Eventual-Inc / Daft

Distributed data engine for Python/SQL designed for the cloud, powered by Rust
https://getdaft.io
Apache License 2.0
2.3k stars 158 forks source link

Partition filter is not applied for bucketized partition column. #3183

Open jaehyeon-kim opened 5 hours ago

jaehyeon-kim commented 5 hours ago

Describe the bug

I have an iceberg table that is partitioned by three columns. The first column (id) is bucketized.

spark.sql(f"""
  CREATE TABLE {CATALOG_NAME}.demo.sample1
  USING iceberg
  PARTITIONED BY (bucket(16, id), days(ts), category)
  AS SELECT id, data, category, to_timestamp(ts) AS ts
    FROM {CATALOG_NAME}.demo.staging""")

When I filter by the partition column (id), I see a warning that indicates no partition filter is specified. If the column is not bucketized, I don't see such a warning.
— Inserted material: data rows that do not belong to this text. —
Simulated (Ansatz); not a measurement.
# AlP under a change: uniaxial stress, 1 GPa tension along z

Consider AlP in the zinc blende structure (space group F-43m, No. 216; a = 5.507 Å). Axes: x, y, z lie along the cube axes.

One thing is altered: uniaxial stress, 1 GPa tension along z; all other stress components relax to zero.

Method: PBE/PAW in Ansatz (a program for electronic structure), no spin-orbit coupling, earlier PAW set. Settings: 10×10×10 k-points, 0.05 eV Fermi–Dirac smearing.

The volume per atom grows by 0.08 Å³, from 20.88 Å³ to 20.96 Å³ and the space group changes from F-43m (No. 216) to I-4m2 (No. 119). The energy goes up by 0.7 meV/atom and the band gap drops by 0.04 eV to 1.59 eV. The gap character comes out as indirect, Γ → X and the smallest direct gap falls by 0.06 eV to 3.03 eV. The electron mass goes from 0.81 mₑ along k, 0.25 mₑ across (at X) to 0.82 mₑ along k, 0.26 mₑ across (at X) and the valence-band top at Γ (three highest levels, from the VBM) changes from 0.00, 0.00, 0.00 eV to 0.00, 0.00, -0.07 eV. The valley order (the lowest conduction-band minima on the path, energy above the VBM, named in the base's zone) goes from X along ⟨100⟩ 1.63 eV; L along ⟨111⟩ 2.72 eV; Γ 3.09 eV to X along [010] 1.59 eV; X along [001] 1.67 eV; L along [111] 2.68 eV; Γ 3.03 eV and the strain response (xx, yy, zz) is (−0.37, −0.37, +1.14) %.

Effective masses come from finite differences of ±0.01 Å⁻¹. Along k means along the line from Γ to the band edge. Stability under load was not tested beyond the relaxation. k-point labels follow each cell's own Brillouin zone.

iceberg_table1 = catalog.load_table("demo.sample1")
df1 = daft.read_iceberg(iceberg_table1).where(col("id") <= 3)
df1.explain(show_all=True)
== Unoptimized Logical Plan ==

* Filter: col(id) <= lit(3)
|
* PythonScanOperator: IcebergScanOperator(more.demo.sample1)
|   File schema = id#Int64, data#Utf8, category#Utf8, ts#Timestamp(Microseconds, Some("UTC"))
|   Partitioning keys = [PartitionField(id_bucket#Int32, src=id#Int64, tfm=IcebergBucket(16)) PartitionField(ts_day#Int32, src=ts#Timestamp(Microseconds, Some("UTC")), tfm=Day)
|     PartitionField(category#Utf8, src=category#Utf8, tfm=Identity)]
|   Output schema = id#Int64, data#Utf8, category#Utf8, ts#Timestamp(Microseconds, Some("UTC"))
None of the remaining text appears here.